Exclusive Interview and Photos: Director Gabriel Carrer Talks THE DEMOLISHER

SHOCK talks to Canadian filmmaker Gabriel Carrer about THE DEMOLISHER and future projects.

With the Eli Roth redux of Michael Winner’s venerable vigilante classic DEATH WISH on the horizon, it behooves all fans of such violent, vengeance-drenched psyche-thrillers to look to the North. Why? Because a Canadian lad named Gabriel Carrer has already remade DEATH WISH. Well, not so much remade as pummeled it to a pulp, thrown it into a blender with a mash of other hard-edged urban shock classics and used the resulting paste to paint a stark new picture of stylized dread, madness and chest-beating violence.

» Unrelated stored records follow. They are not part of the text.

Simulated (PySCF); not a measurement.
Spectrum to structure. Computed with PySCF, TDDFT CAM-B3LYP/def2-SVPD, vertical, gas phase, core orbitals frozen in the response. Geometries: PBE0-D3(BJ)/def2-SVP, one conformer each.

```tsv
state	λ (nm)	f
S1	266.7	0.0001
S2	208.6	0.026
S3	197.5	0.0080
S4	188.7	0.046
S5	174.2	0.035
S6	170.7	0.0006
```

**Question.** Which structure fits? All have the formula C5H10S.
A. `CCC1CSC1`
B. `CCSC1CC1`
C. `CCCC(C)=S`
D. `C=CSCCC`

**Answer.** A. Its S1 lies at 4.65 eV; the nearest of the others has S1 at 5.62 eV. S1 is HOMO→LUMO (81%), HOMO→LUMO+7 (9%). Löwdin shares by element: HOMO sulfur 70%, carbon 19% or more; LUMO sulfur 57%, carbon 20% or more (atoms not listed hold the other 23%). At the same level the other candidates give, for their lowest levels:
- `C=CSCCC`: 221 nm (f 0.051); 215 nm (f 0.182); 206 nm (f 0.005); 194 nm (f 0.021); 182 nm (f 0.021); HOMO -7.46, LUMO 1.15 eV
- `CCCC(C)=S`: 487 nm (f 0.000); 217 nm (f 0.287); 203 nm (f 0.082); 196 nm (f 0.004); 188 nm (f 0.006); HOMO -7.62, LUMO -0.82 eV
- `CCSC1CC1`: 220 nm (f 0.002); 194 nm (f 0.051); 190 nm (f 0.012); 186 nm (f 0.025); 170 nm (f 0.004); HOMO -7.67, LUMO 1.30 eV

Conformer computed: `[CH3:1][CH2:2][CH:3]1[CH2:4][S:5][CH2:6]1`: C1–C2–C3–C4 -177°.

The film is THE DEMOLISHER, a slickly realized indie shot in Guelph and Toronto that, in 2015, enjoyed festival play around the world and garnered rave reviews from international press.

The film stars prolific indie actor Ry Barrett (SAVE YOURSELF, NEVERLOST) as a man who, after his wife is severely injured, dons riot armor and takes to the Toronto streets to pulverize the scum that slither ’round late at night. But when he erroneously targets a woman who he thinks is a criminal, he stops at nothing to find her and “demolish” her. With his moral compass now as skewed as his sanity, a cat and mouse game leads to a disastrous finale.

THE DEMOLISHER is a solid piece of filmmaking, betraying its modest budget and delivering a juiced-up, action-oriented Peckinpah-meets-Nicolas Winding Refn poem about the corrosive (but cool looking!) nature of violence.

With news of a U.S. release bubbling on the horizon (the film has already been released in Germany), SHOCK talked to Carrer about his mean mutha of a movie and his new picture, which will be featured at Fantasia’s “Frontieres” program this year.

SHOCK: THE DEMOLISHER feels like an 80s vigilante epic but has a modern, hard-edge. Can you break down its influence aesthetically and thematically?

CARRER: The film carried on what we aesthetically couldn’t fully explore in my previous film, IN THE HOUSE OF FLIES. We kept the camera very still, but now we are in open wide places, so how could we tell the story of these characters in the most simplest way?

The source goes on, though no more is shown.